2. Find k largest/smallest elements in an array***

Problem:

Given an array of elements find k largest or smallest elements of it.

Examples:

Input: [1, 23, 12, 9, 30, 2, 50] and k=3

Output: 50, 30, 23

Approach-1: Use Sorting
  • Sort the elements and then pick its first k elements.
  • Time Complexity: O(nlogn)
Approach-2 Use Heap
  • Build a Max Heap tree in O(n).
  • Use Extract Max k times to get k maximum elements from the Max Heap O(klogn).
  • Time complexity: O(n + klogn)
Implementation
from heapq import heapify, nlargest, nsmallest

def find_k_largest(arr, k):
    heapify(arr)
    print("The {} largest numbers in list are : {}".format(k, nlargest(k, arr)))

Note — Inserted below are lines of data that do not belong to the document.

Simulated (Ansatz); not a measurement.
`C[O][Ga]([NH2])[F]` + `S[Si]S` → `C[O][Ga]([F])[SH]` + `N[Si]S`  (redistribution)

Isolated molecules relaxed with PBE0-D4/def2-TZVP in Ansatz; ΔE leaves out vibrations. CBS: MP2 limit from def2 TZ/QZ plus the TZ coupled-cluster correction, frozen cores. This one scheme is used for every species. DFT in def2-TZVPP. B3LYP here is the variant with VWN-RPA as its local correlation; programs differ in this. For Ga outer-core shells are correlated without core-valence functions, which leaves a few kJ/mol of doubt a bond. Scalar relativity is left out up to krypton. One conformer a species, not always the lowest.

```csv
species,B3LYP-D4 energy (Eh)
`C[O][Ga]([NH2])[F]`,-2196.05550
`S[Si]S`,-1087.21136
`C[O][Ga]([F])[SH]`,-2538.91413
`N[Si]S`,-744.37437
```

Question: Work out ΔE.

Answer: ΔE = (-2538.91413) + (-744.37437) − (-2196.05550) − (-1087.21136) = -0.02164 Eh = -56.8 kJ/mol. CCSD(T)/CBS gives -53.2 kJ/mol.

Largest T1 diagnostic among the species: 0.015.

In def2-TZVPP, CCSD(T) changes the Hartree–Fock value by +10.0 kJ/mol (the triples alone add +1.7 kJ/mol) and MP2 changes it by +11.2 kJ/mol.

def find_k_smallest(arr, k):
    heapify(arr)
    print("The {} smallest numbers in list are : {}".format(k, nsmallest(k, arr)))


print("Example-1: find_k_largest([1, 23, 12, 9, 30, 2, 50], 3)")
find_k_largest([1, 23, 12, 9, 30, 2, 50], 3)

print("\nExample-2: find_k_smallest([1, 23, 12, 9, 30, 2, 50], 2)")
find_k_smallest([1, 23, 12, 9, 30, 2, 50], 2)

Output:

k_largest_smallest_output

Complexity:
  • Time: O(n+klogn)